News doesn't always have the most important things to you, but it clues you in on the world.
Just because I may learn some small things that probably does not affect me directly and additionally receive some news that make my mood worse due to hearing some yet another negative news about bad stuff / politics / yada yada, what's the point?
80% of the news I read is HN and some programming related websites and whenever I jump into "mainstream" media, then I feel like I'm reading some shit - click baits, tragedies, controversial stuff, drama seeking, celebrities
it's irrelevant for me
There's a profound difference in what you get out of a curated editorial in the Economist and the talking heads on Fox News.
I'd argue the former has tremendous value and isn't presented in a way that pokes at our anxieties.
Best case scenario is that you are shown a select few fragments of reality, strategically arranged. Worst case scenario is the fragments themselves are questionable.
I don't feel like someone is trying to inform me when I watch the news. I feel like someone is trying to manipulate me.
1) Things happen around the world that you can't observe.
2) People need to participate in democracy for democracy to work.
3) Things that happen elsewhere might affect things locally through latter order effects.
Can we agree on those assumptions?
If so, you may need to keep at least somewhat up to date on current events. How would you do so without news?
Further; painting all "news" with the same brush is getting real old. It's not a single organism.
Kind of
1 - Sure. But the idea that your news of choice gives you a representative, unbiased picture of that is laughable.
2 - I disagree. Casting ballots to potentially swap heads of governments - who are largely symbolic and functionally impotent - barely qualifies as participating at all. Power in modern democracies spread very thin, and most of it is not elected.
3 - Sure, I suppose.
Books might capture the feelings of now: 1984 wasn't making predictions, but illustrated the concerns of the current time. Same for the things in "A Brave new World".
Reading books about the history of cooking isn't going to give you much of a worldview, nor is it going to prepare you for a government restricting your ability to get birth control, abortion, or sterilization surgeries. Books also aren't worth much if you don't reflect on them - but once you do reflect, they aren't realistically all that much better or worse than other artistic mediums and you don't even have to read the books to get advantages (some visual adaptations are good, and there are always audiobooks too).

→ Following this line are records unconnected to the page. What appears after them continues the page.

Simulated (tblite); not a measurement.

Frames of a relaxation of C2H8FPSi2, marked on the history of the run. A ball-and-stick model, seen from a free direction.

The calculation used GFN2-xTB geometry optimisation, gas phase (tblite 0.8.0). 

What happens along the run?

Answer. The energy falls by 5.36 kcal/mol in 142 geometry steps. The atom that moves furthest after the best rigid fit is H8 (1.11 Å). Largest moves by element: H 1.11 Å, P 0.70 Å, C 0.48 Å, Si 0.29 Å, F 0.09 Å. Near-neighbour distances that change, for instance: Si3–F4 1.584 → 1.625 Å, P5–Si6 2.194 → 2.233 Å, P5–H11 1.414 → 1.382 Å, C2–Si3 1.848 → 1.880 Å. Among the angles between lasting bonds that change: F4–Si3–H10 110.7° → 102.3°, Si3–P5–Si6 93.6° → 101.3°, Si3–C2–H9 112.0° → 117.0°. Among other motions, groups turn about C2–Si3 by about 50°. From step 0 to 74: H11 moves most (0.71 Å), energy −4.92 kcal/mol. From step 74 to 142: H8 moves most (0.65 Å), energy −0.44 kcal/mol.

It isn't to say that you cannot learn from them, but it isn't the same sort of information.
An exercise I came up with years ago: On a piece of paper write down the most important issues in the world. If they match the exposure that the typical news media provides, then you've lost the ability to have an independent perspective.
There is nothing actionable to be gained from the news. In a tragedy, victims have victim shit to do. They aren't learning what to do next by watching NBC. The authorities local to the incident manage the situation.